Modi's slogan Beti bachao-Beti padhao — Save the girl, educate the girl — is a bold plan, easy to say but far harder to embed in the psyche of those raised to believe girls are of little value.
Rape "happens in schools, cabs, while playing outside the house, and if a girl comes back late from work, at nine, then it happens with her as well," said Nirbhaya's mother.
"So change the mindset behind it, and the judicial system and the police. It is only then something will happen, otherwise, it will merely remain a slogan."
It is, partly, that mindset, the deeply embedded attitudes that are presumably getting in the way of the necessary progress, legal and otherwise.
These are the attitudes that were highlighted in the BBC documentary the Indian government banned last week in a move many here found surprising, especially given Modi’s apparent openness on the subject.
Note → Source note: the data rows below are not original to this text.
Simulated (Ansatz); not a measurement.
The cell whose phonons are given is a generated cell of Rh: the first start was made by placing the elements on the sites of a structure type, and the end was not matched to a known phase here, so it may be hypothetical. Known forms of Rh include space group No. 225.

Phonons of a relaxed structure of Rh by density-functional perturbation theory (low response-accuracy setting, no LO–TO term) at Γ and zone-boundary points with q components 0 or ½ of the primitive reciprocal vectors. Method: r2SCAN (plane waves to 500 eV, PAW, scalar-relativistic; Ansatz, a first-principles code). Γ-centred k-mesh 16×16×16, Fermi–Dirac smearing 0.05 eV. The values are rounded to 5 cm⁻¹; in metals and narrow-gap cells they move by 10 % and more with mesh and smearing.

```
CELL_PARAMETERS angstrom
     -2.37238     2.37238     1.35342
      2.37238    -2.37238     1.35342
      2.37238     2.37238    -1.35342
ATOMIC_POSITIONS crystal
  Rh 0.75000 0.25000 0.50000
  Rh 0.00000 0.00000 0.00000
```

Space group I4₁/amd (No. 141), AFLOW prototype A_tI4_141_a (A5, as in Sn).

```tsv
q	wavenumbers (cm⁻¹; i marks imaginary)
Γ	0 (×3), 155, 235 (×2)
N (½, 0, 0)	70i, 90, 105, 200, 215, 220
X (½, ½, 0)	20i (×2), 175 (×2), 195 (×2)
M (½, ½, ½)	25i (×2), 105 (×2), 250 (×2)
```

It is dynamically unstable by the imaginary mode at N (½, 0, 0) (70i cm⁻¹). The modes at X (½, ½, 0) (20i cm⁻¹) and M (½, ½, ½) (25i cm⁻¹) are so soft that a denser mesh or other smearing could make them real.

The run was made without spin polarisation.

There are still reasons for optimism. That Nirbhaya’s mother chooses to fight now speaks to both stagnation, as well as progress: She has, after all, turned activist in search of legal solutions.
And, along with her husband, she visits the slums of Delhi, where rape is rampant and complaints are often ignored. She helps give the overlooked women there a voice. Perhaps get their cases registered.
Is it a fight they will win? Her husband is more optimistic than she is.
"Of course it will happen. If there is night, there is also morning," he says. "We will fight until we see some light."